Tuesday, November 23, 2010
For many racers, the most terrifying accident has been that which results in a broken back. Back protectors have come directly from the race track and into road riding, and it is still racing which is driving development. I am very cautious in choosing a back protector, and currently rely on the Knox Aegis Back Protector which is a British product right at the cutting edge of protection design.

Beginning with the most important, the Aegis has been tested and approved to EN1621-2 Level 2 which is the highest rating under current European regulations. Impacts above this level are going to result in very serious injury or death.

Knox Aegis Back Protector
In addition to sizes ranging from child to large adult, the Aegis Back Protector has a variety of adjustments which allows it to mold to each individual user. 
The Aegis looks worlds away from the shaped pieces of foam rubber we first wore as back protectors, but these were still a giant step forward compared with nothing. The outside of the Aegis protector (the name is ripped off from Greek mythology and originally referred to a magic shield) is made up from a series of small plastic plates which Knox refers to as a honeycomb structure. These are arranged in “flex channels” which enable the plates to move freely but within a limited range. The result is that the protector will accurately mold to the shape of the rider’s back.

Beneath these plates is a sophisticated piece of foam rubber which has raised ribs to keep the foam from sticking to the rider’s back. This can be a real problem with tight-fitting race leathers, and the Knox design really does work in practice.

The Aegis protector comes in nine different sizes which cover a wide range of sizes from child to large adult. Getting the correct size is important not only for safety, but for comfort.

The big idea behind the Aegis is that it becomes a second, armored spine. But like all body transplants, it needs some help to work properly. The first thing is to get the straps in the correct position because there are a variety of potential adjustments. It is worth playing around with these for some time because once the adjustments are chosen, the back protector will need a couple of hours of breaking in until it transforms to a custom made item. At this point, the Aegis will have molded itself to your particular body shape in a way which is uncannily accurate, and it really does become an exoskeleton, just as Knox claims.

Because my race leathers are custom made and, therefore, tight, I take a minute or so before each race to ease the Aegis down to the bottom of my spine and this automatically positions it correctly at the neck. Placed like this, I never feel that I am wearing the protector and it is completely comfortable even in long races and hot weather.

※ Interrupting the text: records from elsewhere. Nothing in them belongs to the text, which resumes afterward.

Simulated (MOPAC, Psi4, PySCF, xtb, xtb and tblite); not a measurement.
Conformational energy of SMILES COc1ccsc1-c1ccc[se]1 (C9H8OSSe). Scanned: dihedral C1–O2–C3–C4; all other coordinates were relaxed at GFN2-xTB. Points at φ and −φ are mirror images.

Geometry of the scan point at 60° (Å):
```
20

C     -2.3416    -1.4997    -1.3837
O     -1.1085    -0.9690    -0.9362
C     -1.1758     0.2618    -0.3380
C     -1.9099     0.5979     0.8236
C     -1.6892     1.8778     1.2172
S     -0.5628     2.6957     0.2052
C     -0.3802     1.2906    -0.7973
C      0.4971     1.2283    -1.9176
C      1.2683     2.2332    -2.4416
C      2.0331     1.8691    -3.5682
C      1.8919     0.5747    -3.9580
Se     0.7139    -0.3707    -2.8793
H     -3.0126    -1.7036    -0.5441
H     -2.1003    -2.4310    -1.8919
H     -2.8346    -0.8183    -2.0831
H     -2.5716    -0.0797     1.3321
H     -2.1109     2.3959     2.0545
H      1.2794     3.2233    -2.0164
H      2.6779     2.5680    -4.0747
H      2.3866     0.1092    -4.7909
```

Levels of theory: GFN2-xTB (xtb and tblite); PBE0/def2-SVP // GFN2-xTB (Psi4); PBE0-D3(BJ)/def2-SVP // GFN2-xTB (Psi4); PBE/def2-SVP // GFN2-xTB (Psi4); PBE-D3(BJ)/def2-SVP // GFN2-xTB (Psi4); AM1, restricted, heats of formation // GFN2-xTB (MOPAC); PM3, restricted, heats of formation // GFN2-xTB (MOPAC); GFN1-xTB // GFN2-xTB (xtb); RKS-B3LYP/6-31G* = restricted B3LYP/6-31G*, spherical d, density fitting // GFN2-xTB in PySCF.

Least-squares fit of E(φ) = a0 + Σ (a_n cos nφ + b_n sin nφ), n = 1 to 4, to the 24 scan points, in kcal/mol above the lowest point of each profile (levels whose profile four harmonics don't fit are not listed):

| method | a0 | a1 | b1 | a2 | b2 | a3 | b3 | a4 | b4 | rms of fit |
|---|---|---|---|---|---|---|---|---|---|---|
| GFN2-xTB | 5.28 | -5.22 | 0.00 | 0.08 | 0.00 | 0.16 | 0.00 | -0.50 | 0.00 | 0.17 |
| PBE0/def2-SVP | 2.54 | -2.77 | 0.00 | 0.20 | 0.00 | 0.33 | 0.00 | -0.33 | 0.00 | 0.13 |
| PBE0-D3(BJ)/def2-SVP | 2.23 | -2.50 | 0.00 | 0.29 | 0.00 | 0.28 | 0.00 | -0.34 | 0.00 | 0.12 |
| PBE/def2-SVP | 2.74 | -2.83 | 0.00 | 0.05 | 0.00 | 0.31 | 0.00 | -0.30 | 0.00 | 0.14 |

The Aegis comes with kidney protectors which fit onto the bottom straps. These are substantial items but are simply in the wrong position for racing, and are useless in the real world. They might work well on a road bike, but only one with a very relaxed seating position.

In my big crash at Donington I initially slid down the track face first and only later rolled on to my back. Clearly, this wasn’t the ultimate test of the Aegis but I can report that it didn’t move a millimeter and there was not even a hint of a sore back. Before back protectors, this would not have been the case.

Having used the Aegis all season, I am really impressed with every aspect of it and it will be essential equipment for me next year.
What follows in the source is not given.